The great cultural critics of history have the ability to transport their readers to a specific time and place while seamlessly commenting on nature of the society. From Walter Benjamin's Paris to Joan Didion's California, their taut exposition makes even the least worldly reader an instant expert, even a participant, in the culture at hand. Thomas Carlyle, in "Signs of the Times," so describes Victorianism from within:

With individuals, in like manner, natural strength avails little. No individual now hopes to accomplish the poorest enterprise single-handed and without mechanical aids; he must make interest with some existing corporation, and till his field with their oxen. In these days, more emphatically than ever, "to live, signifies to unite with a party, or to make one." Philosophy, Science, Art, Literature, all depend on machinery. No Newton, by silent meditation, now discovers the system of the world from the falling of an apple; but some quite other than Newton stands in his Museum, his Scientific Institution, and behind whole batteries of retorts, digesters, and galvanic piles imperatively "interrogates Nature," who however, shows no haste to answer. In defect of Raphaels, and Angelos, and Mozarts, we have Royal Academies of Painting, Sculpture, Music; whereby the languishing spirits of Art may be strengthened, as by the more generous diet of a Public Kitchen. Literature, too, has its Paternoster-row mechanism, its Trade-dinners, its Editorial conclaves, and huge subterranean, puffing bellows; so that books are not only printed, but, in a great measure, written and sold, by machinery. National culture, spiritual benefit of all sorts, is under the same management. No Queen Christina, in these times, needs to send for her Descartes; no King Frederick for his Voltaire, and painfully nourish him with pensions and flattery: any sovereign of taste, who wishes to enlighten his people, has only to impose a new tax, and with the proceeds establish Philosophic Institutes. Hence the Royal and Imperial Societies, the Bibliothèques, Glyptothèques, Technothèques, which front us in all capital cities; like so many well-finished hives, to which it is expected the stray agencies of Wisdom will swarm of their own accord, and hive and make honey. In like [102/103] manner, among ourselves, when it is thought that religion is declining, we have only to vote half-amillion's worth of bricks and mortar, and build new churches. In Ireland it seems they have gone still farther, having actually established a "Penny-a-week Purgatory-Society"! Thus does the Genius of Mechanism stand by to help us in all difficulties and emergencies, and with his iron back bears all our burdens.

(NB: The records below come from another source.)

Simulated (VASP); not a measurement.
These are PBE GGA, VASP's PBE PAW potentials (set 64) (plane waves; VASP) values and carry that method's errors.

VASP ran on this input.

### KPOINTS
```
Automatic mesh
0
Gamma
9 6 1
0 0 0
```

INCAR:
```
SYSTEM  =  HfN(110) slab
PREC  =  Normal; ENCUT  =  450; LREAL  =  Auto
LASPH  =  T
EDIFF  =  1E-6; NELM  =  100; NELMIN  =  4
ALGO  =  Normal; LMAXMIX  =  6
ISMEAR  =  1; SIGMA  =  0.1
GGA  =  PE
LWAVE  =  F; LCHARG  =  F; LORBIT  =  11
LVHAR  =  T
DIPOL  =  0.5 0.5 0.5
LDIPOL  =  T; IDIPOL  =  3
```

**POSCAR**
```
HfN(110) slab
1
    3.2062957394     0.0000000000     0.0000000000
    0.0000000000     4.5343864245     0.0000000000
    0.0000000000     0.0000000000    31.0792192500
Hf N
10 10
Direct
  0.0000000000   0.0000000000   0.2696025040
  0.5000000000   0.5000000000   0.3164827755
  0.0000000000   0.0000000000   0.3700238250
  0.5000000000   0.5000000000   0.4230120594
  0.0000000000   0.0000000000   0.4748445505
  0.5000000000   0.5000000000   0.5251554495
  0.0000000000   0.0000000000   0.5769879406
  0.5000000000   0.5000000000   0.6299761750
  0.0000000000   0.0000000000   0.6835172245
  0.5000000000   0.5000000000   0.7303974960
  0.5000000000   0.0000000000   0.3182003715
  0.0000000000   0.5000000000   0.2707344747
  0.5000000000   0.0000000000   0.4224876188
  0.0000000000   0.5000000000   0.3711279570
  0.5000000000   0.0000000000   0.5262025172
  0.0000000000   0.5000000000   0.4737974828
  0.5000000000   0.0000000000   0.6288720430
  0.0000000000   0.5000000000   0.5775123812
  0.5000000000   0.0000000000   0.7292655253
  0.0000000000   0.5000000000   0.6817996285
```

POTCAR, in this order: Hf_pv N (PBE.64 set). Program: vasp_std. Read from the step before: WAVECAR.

Carlyle uses the intellectual heroes of the past to contrast the mechanization he sees around him. By assuming some shared knowledge between himself and his readers, as in his allusion to "King Frederick for his Voltaire," he builds a relationship with his reader, allowing him to use more precise descriptions of the "the Times" to propel his own argument.

Questions

1. Is Carlyle's use of individuals like Newton, Raphael, Mozart, and Voltaire a sound argument or an example of hyperbole?

2. To what effect does Carlyle use the repetition of the suffix "-thèques," ("like so the Bibliothèques, Glyptothèques, Technothèques")?

3. "Literature too, has its Paternoster-row mechanism, its Trade-dinners, its Editorial conclaves, and huge subterranean puffing bellows; so that books are not only printed, but in a great measure, written and sold, by machinery." In the above sentence Carlyle uses the language of the publishing business to explain its mechanization. How does Thomas Wolfe employ this strategy in "The Pump House Gang"?

4. Carlyle concludes this paragraph with a characterization of machinery as a hero, "the Genius of Mechanism." How does this summarize his reflections? Does this characterization offer a value judgment of mechanization?